Tuesday, June 28, 2016

Holding On

Susan chimes in: We were intrigued when Joey Truman, a novelist from New York City who was born in Wyoming contacted us. Geography informs our writing lives, and Joey has gone from the sparse, open spaces of the West to the bustling excitement of the big city (and they don't get much bigger). Along the way, he has gathered insights he shares here with you.

Guest post by Joey Truman

Joey Truman posing on his 1980 Oldsmobile Cutlass Supreme
in the badlands around Worland.
When I moved to New York I was nineteen. Well not yet, not specifically. I was living on Race street in Denver, just off of Colfax, the longest street in America. My friend Iver had come blazing through town on his way to Tacoma to meet a friend of his, hold on, I just got ahead of myself.

Denver was the Big City. The catalyst to the world. Being from a small town in Wyoming it appeared vast, foreboding, and dangerous. But there wasn’t another option. Salt Lake was insulated and Chicago was too far away. Denver seemed like a cattle guard, scary at first, but if you understood it, it was just something to be navigated. 

I had been living in Powell, playing in a band with a couple of friends and wishing for something more. A friend of ours was living in Denver at the time, and needed roommates. Turns out that this was something common. Something we would be good at, filling up space for friends with houses. 

We took the Greyhound to Greeley. We spent a few days there playing music in peoples living rooms and smelling burning blood from the meat processing plant. That smell still sticks to me to this day.
Joey's band playing a street fair in Laramie in the '90s
When we got to Denver we moved in with our friend Mike. There were two bedrooms and five of us. Mike got his own room because he had the lease and the four of us in the band shared the other bedroom. Nobody had a mattress. We all slept in sleeping bags. On the floor.
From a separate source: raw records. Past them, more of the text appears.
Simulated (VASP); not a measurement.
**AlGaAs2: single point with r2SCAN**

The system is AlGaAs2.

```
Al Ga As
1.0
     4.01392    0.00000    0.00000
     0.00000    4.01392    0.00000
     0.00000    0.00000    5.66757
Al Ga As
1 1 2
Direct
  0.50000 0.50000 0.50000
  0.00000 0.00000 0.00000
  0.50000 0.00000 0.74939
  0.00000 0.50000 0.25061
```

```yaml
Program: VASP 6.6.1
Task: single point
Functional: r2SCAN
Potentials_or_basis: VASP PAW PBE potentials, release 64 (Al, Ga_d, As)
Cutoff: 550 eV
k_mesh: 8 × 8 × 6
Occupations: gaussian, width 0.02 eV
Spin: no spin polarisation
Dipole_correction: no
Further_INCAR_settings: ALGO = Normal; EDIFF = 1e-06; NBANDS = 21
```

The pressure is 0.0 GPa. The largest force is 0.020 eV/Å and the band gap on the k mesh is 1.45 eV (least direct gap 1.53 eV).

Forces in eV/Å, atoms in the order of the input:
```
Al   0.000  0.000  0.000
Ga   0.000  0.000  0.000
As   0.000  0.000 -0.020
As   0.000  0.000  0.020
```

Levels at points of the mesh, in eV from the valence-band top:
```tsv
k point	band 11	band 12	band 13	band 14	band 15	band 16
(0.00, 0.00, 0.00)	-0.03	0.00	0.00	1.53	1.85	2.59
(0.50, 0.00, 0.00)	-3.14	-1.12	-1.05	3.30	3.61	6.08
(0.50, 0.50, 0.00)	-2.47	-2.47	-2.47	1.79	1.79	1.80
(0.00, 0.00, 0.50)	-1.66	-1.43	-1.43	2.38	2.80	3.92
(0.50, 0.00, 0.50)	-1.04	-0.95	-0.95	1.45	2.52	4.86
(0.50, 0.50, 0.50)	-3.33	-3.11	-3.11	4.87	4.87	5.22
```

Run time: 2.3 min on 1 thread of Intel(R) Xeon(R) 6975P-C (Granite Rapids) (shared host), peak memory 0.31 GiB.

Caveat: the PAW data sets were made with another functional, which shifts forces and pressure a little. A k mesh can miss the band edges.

We got jobs at Ticket Master and took the 25 bus to work. At night we drank beer and thought about the future. We were poor but happy. We had a rehearsal studio downtown, and the band sounded good.

When my friend Iver came through town he told us about his apartment in New York, about how he had an extra two rooms and the rent was cheap. We stayed up all night talking about moving there. We decided to move there.

This was October, 1996.

Now writing in New York City.
I think of this often because it informs the way I write. I was always so terrified of the outside world while growing up in Wyoming. Even Denver, the most milk-toast of cities, and I don’t mean that as an insult, but I have been all over the world, and Denver is a very easy and simple city, but it was so absolutely terrifying that just hanging out on Colfax gave me a jolt, the weirdoes and the disabused. And how scared I was moving to New York, and how tame it seems now. I don’t know, just the thought process of dealing with that makes me embarrassed.

But at the same time when I go back home I find myself on the edge of mountains during a casual hike, like, wherever, Carter Mountain, and can’t look down because I am unsure of my footing. And my brother telling me to relax, you couldn’t fall down even if you wanted to. 

But here, here in New York, I am the essence of courage. Making art that no one else would make, because it is on the perimeter, and almost nobody else would like it except a few people in Wyoming, I don’t know, I think of my brothers hunting sheep in the Bighorns and I think:

Art is not scary, who gives a sh*t, it’s just Ideas.

You can’t be afraid of Ideas.

I think of this every time I go to put something out in the world:

You couldn’t fall, even if you wanted to.


Joey Truman is a Writer/Performer/Musician/Visual Artist/Actor in precisely that order. He is from Wyoming. He now lives in Brooklyn, NY. For the last 15 years He has worked most notably with The Collapsable Giraffe and Findlay//Sandsmark (Iver Findlay, Jim Findlay, Marit Sandsmark, Pal Asle Petersen). During this period he has also worked with Jim Dawson, Jeff Sugg, Jack Warren, Gandalf Gavan, Young Jean Lee, Diane Madden, Eric Dyer, Stephen Moses, Claudia La Rocco, among other very notable artists.  As a musician he is currently in three bands: Um, Wet Dream Machine, and Bronco Dilator.
He has written 2 novels, and has three in progress. His first novel, Postal Child, was published by Whiskey Tit Press. His latest novel, Killing the Math, is set in Worland, Wyo.: "Five brothers, one just on the cusp of realizing he might be too big for the place. What could possibly go wrong?"


  1. I didn't know Colfax was the longest street in America! Oh, the memories... :-) and ouch! I can smell the rose water at Mataam Fez, as we speak.

    I've been to New York a few times. Had a hard time negotiating the sidewalk crowds--country trout swimming against the city current, it seems.

    Thanks for this post. I couldn't fall if I wanted to, eh? You're right, Joey. So right. "It's just Ideas." We must remember.

    Before I get back to writing, how can I find a copy of Killing the Math?

  2. Well, if you come to Denver and hang out on Colfax, it might seem dangerous to a country kid. Hell, it's dangerous to the city kids too. Lots of drugs, booze, and wild, wild women.

    Funny that Joey was living within a block of Colfax on Race. The Lighthouse Writers Workshop building is on Race within a block of Colfax, on the north side. Nice coincidence.

    I'll have to remember that "You couldn't fall, even if you want to" as I start trying to get my first try at a novel shaped up.

    Nice post.

  3. No, thank you! Fun to write about the good times.

    Um, you can get the book two places, the Whiskey Tit website which is www.whiskeytit.com, and you can get it on amazon.com too.

  4. Thanks Art!

    It's good advice, if that's what you wanna call it. Good luck with the novel!